Led By Short-Covering Or Not, Last Week’s Rally Overdue As Equity Indices Have Remained Under Pressure For Weeks Now

posted in: Economy, Equities, Technicals | 0

It is too soon to say if last week’s rally was primarily the result of short-covering. It may be, but the fact remains that equity bulls did defend important support. A relief rally was due given the fact that the major indices were down a decent amount from their recent highs.

Ahead of the late-March low in the ETF, QQQ (Invesco QQQ Trust) short interest hit a two-year high mid-March (Chart 1). At 58.9 million, short interest has persistently risen since December-end last year when it hit a 15-month low 43 million.

This rising trend of bearish bias is in line with how short interest in the major equity indices is behaving. Mid-March, Both NYSE and Nasdaq short interest hit a new high, respectively at 20.7 billion and 20 billion (not shown here).

It is too soon to say if last week’s rally in QQQ, or the Nasdaq 100, is only the result of short-covering. In recent weeks, shorts were consistently adding, and the tech-heavy index was taking it on the chin. From this standpoint, shorts were doing very well, and locking in at least some gains would make sense.

Last week, the Nasdaq 100 rallied four percent to 24046, bottoming on Monday at 22841; through that low, it was down 12.8 percent from the all-time high 26182 recorded on 29 October. Selling accelerated after tech bulls’ breakout attempt on 28 January fell short by 17 points (Chart 2). Going into last week, the index had been down in eight of nine weeks.

Last Monday’s low represented a slight breach of horizontal support at 22900s, but in the end it held, essentially closing right at short-term lateral resistance; should this get taken out, the path to the 200-day moving average at 24448, which also lines up with straight-line resistance at 24400s, opens up.

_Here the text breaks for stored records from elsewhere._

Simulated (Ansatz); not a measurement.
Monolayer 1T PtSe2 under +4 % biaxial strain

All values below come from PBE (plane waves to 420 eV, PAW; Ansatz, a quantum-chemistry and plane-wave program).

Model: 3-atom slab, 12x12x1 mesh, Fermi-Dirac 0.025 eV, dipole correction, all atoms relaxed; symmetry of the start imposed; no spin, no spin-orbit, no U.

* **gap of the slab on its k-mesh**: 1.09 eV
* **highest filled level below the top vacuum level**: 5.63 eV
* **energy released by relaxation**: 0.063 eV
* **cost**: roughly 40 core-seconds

From bulls’ perspective, the good thing is that they were able to defend support on Monday.

This was also true with the S&P 500, which from the all-time high 7002 posted on 28 January through last Monday’s low 6317 was down 9.9 percent before bids showed up. By the end of the week, the large cap index was up 3.4 percent for the week to 6583. This was the first up week in six – and second in nine (Chart 3).

Come Thursday, which was the last trading session in a holiday-shortened week, the index was down 100 points in the opening minutes, but only to attract consistent bids as soon as resistance-turned-support at 6470s were tagged; the session ended in the green by seven-plus points. It can be argued that short-covering helped, as shorts exited locking in paper profit. Bulls’ mettle will be tested at dual resistance ahead – horizontal at 6630s and the 200-day at 6645.

Small-cap bulls, too, put their foot down last week after initially facing a breach of breakout retest at 2460s. The week opened with Monday’s intraday low of 2405, but only to progressively rally toward Thursday’s close of 2530.

The significance of 2460s goes back to November 2021 when the Russell 2000 rose to 2459 and then reversed lower. Three years later, in November 2024, it retreated after ticking 2466. Last September, those highs were surpassed, but not before a stretched bull-bear tug of war followed around those highs (Chart 4).

Kudos to the bulls for defending this crucial support, rallying the index 3.3 percent last week. At the same time, they have consistently been denied a takeout of 2540s. Last week’s was the fourth week in a row small-cap bulls were denied at this hurdle, with the weekly high of 2541 coming on Wednesday.

Earlier, the Russell 2000 peaked at 2735 on 22 January, before making a series of lower highs. That trendline resistance gets tested around 2590s; the 50-day at 2589 lies around there as well.

The latest weakness in equities has come at a time when several metrics are at/near historical levels. One such is households’ equity allocation, which set a new high in 4Q25. At 42.3 percent, the metric has gone straight up since the 1Q25 low of 38.6 percent, and more so since the 3Q22 low of 32.9 percent (Chart 5). Both these dates represented major lows in equity indices. The S&P 500 bottomed at 3492 in October 2022 and then at 4835 in April last year.

The current equity allocation is much, much higher than the bear market highs of 1Q00 and 3Q07 (black circles in chart). We are in uncharted territory.

The major equity indices peaked well ahead of the February 28 attack by the US and Israel on Iran, but they have remained under pressure as the conflict has dragged on. Amidst this comes last week’s rally in hopes of a resolution, and which likely was helped along by shorts who covered.

The danger in all this is that the uncertainty persists, and the rise in energy prices begins to filter through to the economy. The sharp rise in gasoline prices is yet to result in heightened inflation expectations but is hitting households at a time when wage growth is decelerating. In fact, private employees’ average hourly earnings in March grew 3.5 percent from a year ago to $37.38, and this was the slowest growth rate since May 2021 (Chart 6).